Hello Chestnuteers!

I hope you’ve all had a good week and haven’t been blown away! A quick thank you to the good people at Coombe Abbey Woodturners for looking after me last week when I gave a demo there, it was a very enjoyable evening and a lot of fun. I hope you’re enjoying the Newsletter folks!

A question I’m often asked, but I don’t think I’ve included it here before, is what speed I run the lathe at when using the Buffing Wheel Kit. It’s quite important to remember that speed is not the issue when using the buffing wheels, anything upwards of 600rpm will do the job. At that speed it will take longer to achieve the shine you want, but it can be useful when buffing thin walled items as there is less pressure against the timber. Less heat is also generated and this can be an advantage, and of course as all the wheels are unstitched they will deform more so if you’re working on an intricate or shaped piece this can help too.
The maximum speed for the wheels is 1500rpm, I usually have the lathe running at around 1100rpm when I use the Buffing Wheels, it does the job perfectly and I feel comfortable using it at that speed, which is probably the most important consideration.

I often speak about compatibility (time to mention our Compatibility Chart for anyone new here) and this week I was asked about stains; should water-based stains be used with water-based finishes etc? We prefer Spirit Stains because they allow us to use extremely fade resistant pigments for long-lasting colours, and they are pretty much compatible with any of our finishes, although a degree of care is needed if using Cellulose Sanding Sealer, Melamine Lacquer or Shellac Sanding Sealer over them (aerosol versions are fine and recommended). Water based stains are fine under most finishes as well, but not always as long lasting. Oil based stains are rare these days and best under shellac finishes.

Another call today was about a vase made from a monkey puzzle tree which had been finished with Finishing Oil but kept oozing a resin. We’ve not had this one before and the caller had used the timber many times before without this happening, but as I said, that’s wood! You never quite know what it’s going to throw at you next.
We decided that the solvents in the oil were reactivating a resin in the wood and this is what was coming out. Our caller asked about sanding it off and applying a sanding sealer and wax combination, but wasn’t sure if the sealer would react with any of the Finishing Oil that hadn’t been removed. It wouldn’t react as such, but there’s a real danger it could prevent the sealer from adhering properly. The better bet was to go on with just the wax and allow the oil to act as the sealer. WoodWax 22 is best when no ‘proper’ sealer has been used and if a harder wearing finish is needed Microcrystalline Wax can be applied over the top.
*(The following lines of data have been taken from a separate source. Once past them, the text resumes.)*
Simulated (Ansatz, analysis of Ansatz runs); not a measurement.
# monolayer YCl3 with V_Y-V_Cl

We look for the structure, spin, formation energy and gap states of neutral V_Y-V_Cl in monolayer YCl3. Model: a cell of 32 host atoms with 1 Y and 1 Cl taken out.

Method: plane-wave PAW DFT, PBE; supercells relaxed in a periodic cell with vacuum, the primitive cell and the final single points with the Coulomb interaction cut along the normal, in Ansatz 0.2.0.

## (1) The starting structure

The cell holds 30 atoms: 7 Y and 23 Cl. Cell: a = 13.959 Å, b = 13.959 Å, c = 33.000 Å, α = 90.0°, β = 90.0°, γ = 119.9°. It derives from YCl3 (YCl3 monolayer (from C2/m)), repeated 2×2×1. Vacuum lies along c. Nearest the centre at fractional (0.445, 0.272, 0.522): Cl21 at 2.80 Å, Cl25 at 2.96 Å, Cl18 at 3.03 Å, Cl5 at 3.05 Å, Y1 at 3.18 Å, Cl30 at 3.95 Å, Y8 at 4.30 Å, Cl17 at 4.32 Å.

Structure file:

This weekend sees me in Peterborough with the Village Turners, I’m looking forward to seeing some old friends there. I’ll be at the Midlands Show in Newark next week, of which more later, but I just wanted to mention that at these and any future shows and demos I’m attending we’ve worked out a way to make tickets for our Woodturning Weekender available. So if you want to pick one (or more) up in person we can now do that.